Shelled by Kaiser's Cruisers

Even in ruin, the abbey found new ways to make history. In December 1914, the German battlecruisers Von der Tann and Derfflinger appeared off the coast and opened fire. Their crews were aiming for the Coastguard Station at the end of the headland, but the abbey took considerable damage during the ten-minute bombardment. Scarborough and Hartlepool were struck in the same raid. The attack shocked a British public that had assumed the war would stay on the continent, and the damaged abbey became an unexpected symbol of a conflict that respected no boundaries, not even those of ancient stone.

Dracula's Doorstep

Stoker stayed at a house on the West Cliff during his visits to Whitby, and the town saturated his imagination. The ruined abbey, the graveyard with its weathered headstones, the 199 steps climbing steeply from the harbour to the church above -- all of it entered the novel almost unchanged. In Mina Harker's diary, the abbey is described as seen from across the harbour, its broken arches framing the sky. Today Whitby embraces its Dracula connection with a twice-yearly Goth Weekend that draws thousands of visitors in black Victorian dress. But the abbey itself predates the count by well over a millennium. Its jagged walls have served as a landmark for sailors approaching the harbour for centuries, a purpose far older and more practical than any gothic fiction.

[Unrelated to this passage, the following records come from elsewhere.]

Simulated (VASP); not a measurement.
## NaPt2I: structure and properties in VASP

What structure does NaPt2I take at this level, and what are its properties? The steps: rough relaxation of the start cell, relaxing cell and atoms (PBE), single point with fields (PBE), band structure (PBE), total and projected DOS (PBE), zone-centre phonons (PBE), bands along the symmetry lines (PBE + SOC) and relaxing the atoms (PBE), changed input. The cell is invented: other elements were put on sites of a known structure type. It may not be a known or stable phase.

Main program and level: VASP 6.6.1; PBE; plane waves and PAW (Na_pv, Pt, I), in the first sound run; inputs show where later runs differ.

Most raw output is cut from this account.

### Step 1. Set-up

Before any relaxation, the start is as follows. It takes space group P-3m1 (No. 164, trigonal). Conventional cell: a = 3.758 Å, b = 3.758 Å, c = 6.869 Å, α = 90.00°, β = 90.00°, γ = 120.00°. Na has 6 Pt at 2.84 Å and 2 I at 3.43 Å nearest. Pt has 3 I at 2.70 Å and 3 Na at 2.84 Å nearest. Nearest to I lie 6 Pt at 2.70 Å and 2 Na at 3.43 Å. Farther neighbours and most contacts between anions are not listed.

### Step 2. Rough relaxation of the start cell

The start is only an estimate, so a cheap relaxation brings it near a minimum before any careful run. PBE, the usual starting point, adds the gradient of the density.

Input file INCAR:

Bones Beneath the Headland

The abbey's graveyard holds the remains of Northumbrian royalty: King Oswiu himself, his wife Eanflaed, and their daughter Aelfflaed, who followed Hilda as abbess. Edwin of Deira, the first Christian king of Northumbria, is also buried here. Among the later burials, William de Percy, the Norman baron who refounded the monastery, lies beneath the headland he helped rebuild, alongside Richard de Percy, a signatory to Magna Carta. Today the ruins are a Grade I listed building in the care of English Heritage. The wind still drives off the North Sea, and the abbey's empty windows still frame the same grey sky that Hilda knew. What remains is not just architecture but a layered record of faith, learning, violence, and reinvention stretching across nearly fourteen hundred years.

From the Air

Whitby Abbey sits at 54.488N, 0.608W on the East Cliff headland overlooking Whitby Harbour and the North Sea. Dramatically visible from the air as a skeletal Gothic ruin atop coastal cliffs. Best viewed at 1,500-3,000 ft AGL. Nearest airfield is Scarborough/Sherburn-in-Elmet. The 199 steps and St Mary's Church are visible just south of the ruins. ICAO: EGCJ (Sherburn-in-Elmet) approximately 50nm southwest.